Quote Originally Posted by simontibbett
The Ultima GTR in my eyes is NOT a replica, it is a kit car. There is a difference between a kit car and a replica. The GTM KIND OF looks like a GT40 at different angles, but nobody is gonna be like "omg look a GT40." to realize it isn't. A KIT car is a cool thing, to build your own reliable car, especially if it doesnt LOOK like something it's not. Building a replica to ME is just stupid. So are Fiero kit cars that have Ferrari kits cool? lol. I know the upkeep of exotics having worked on them for a summer, but if you bought it in the first place, you can easily keep it running. The guys who buy a real exotic and never drive it are in debt...

I see the point of having a reliable replica, but in the end, it's fake, does not have the exotic magic a real one does or the advanced engineering, it just kind of LOOKS like it, and if tricking people is all that matters, I can probably trick someone with this Aston Martin replica for my Miata:

Sorry man. You are quite wrong. Most guys that have the money to buy those cars, don't drive them because they are investments. Very few guys who own them take them out and work them the way they were designed to be driven. Most people get them, put them in their garages and show them off, then sell them when they can turn a profit and get something else. Or they are collectors that collect them, not drive them. The average exotic car buyer doesn't use them.
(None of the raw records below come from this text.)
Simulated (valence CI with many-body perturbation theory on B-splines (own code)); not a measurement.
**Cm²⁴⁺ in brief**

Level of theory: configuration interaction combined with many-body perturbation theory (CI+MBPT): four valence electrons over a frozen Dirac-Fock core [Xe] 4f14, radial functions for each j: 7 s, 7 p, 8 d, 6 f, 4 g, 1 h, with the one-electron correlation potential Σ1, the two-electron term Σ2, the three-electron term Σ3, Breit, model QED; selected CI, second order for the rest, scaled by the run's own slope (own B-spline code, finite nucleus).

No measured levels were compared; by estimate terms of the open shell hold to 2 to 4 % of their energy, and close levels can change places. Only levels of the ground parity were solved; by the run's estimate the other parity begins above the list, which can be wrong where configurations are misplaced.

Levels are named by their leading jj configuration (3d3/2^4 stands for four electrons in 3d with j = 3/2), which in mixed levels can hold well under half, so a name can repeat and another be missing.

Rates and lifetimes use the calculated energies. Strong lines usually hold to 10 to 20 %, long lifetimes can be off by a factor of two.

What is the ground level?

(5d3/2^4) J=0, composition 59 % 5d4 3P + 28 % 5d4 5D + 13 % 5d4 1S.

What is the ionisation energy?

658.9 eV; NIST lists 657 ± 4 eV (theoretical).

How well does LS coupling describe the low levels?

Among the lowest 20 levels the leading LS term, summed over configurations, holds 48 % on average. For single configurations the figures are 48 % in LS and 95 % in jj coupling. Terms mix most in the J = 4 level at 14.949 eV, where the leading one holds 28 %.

A Replica IS a kit car. Same exact thing. No difference. They are both vehicles assembled by the purchaser or a shop to which the purchaser takes the vehicle. They are both listed in the same publications. They may both use a chassis from another car, or they may use a full tube chassis. Correct stretch on a Fiero chassis is 97 inches. Some kits do that, some don't. But either way, a tube chassis car is a tube chassis car. You of all people should know the performance difference. Whether it looks like something else or looks like it's own.

So let's see.








All replica's. Does that somehow not make them desirable? Owned by a bunch of cheap bastards who dreamed of having the real thing but couldn't afford it?

Kit cars are all about what you make of them. If they are cheap to start with, they are cheap coming out. If you take your time, build the right chassis, map it out and sink some cash into it, they come out great.